WACC Compiler Project
Tiberiu Andrei Georgescu
PhD Student - Safe and Trusted AI at Imperial College London
& Semi-Book Review for "Engineering a Compiler"
This year was tough. Next to courses that took a long time to prepare for and understand, we have had 3 big projects to work on:
- Pintos, engineering a big part of an operating system
- WACC, writing a compiler for a mock programming language from ground up
- DRP, designing for real people (a program/app/business plan)
Out of these three, WACC was my favourite when it comes to learning experience. It was not the hardest (Pintos), or the most rewarding (DRP), but it was just a great, well rounded project idea. WACC helped me understand better how programming languages are structured as a grammar, how they are converted into machine-readable input and how compilers are able to optimise the code so that the program runs as fast and as smoothly as possible.
While working on this project I have, of course, attended the lectures about compilers. However, what helped me the most was enforcing what I have learnt by reading from this book:
Not only it had more detail for each lecture presented, but it had more advanced, more efficient options for both front-end and back-end compiling.

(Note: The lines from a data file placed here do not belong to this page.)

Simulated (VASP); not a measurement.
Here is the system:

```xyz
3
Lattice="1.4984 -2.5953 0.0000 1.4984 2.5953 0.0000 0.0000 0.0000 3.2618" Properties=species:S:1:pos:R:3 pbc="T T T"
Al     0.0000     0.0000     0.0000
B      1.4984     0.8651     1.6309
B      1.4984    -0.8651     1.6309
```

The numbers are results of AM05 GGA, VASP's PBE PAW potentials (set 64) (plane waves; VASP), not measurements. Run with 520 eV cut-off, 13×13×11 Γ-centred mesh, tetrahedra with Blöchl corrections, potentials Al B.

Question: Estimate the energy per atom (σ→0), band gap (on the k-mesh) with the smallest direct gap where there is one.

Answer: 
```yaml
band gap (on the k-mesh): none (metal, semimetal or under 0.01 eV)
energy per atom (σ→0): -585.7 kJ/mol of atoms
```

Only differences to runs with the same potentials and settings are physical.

Retrospectively, there are many things which I would prefer to have done differently to the way I have done them then when it comes to building the actual compiler. But when it comes to the learning, I do not think there would have been any better way. I had two main sources of input (i.e. the lectures and the book). I had one method of practising what I have learnt (i.e. the actual WACC compiler). Among all of these, as all students, we had support from PhD students working on compilers, to explain misunderstandings and additional design techniques. One of them recommended us to read a research paper for one of the parts of the back-end.
Having all of these sources of information made the Compilers course my favourite of this year (with Networking as a close second). I felt that I understood things easier and faster compared to the other courses, and it felt as a very nice challenge. Difficult, but manageable with all the resources that were offered.
Now, onto the actual WACC Compiler:
The WACC Compiler
The WACC project was split into three parts:
- Front-end
- Back-end
- Extension
The first two parts complete the major part of the project: a (more or less) basic compiler, able to convert any .wacc file in machine readable & executable instructions, whatever means necessary. The last part was our choice: basically whatever we feel like to do in order to upgrade the WACC programming language specification, the compiler itself, with full creative control (in a previous year, one team wrote a fully-fledged operating system in WACC, using their own compiler to convert the code).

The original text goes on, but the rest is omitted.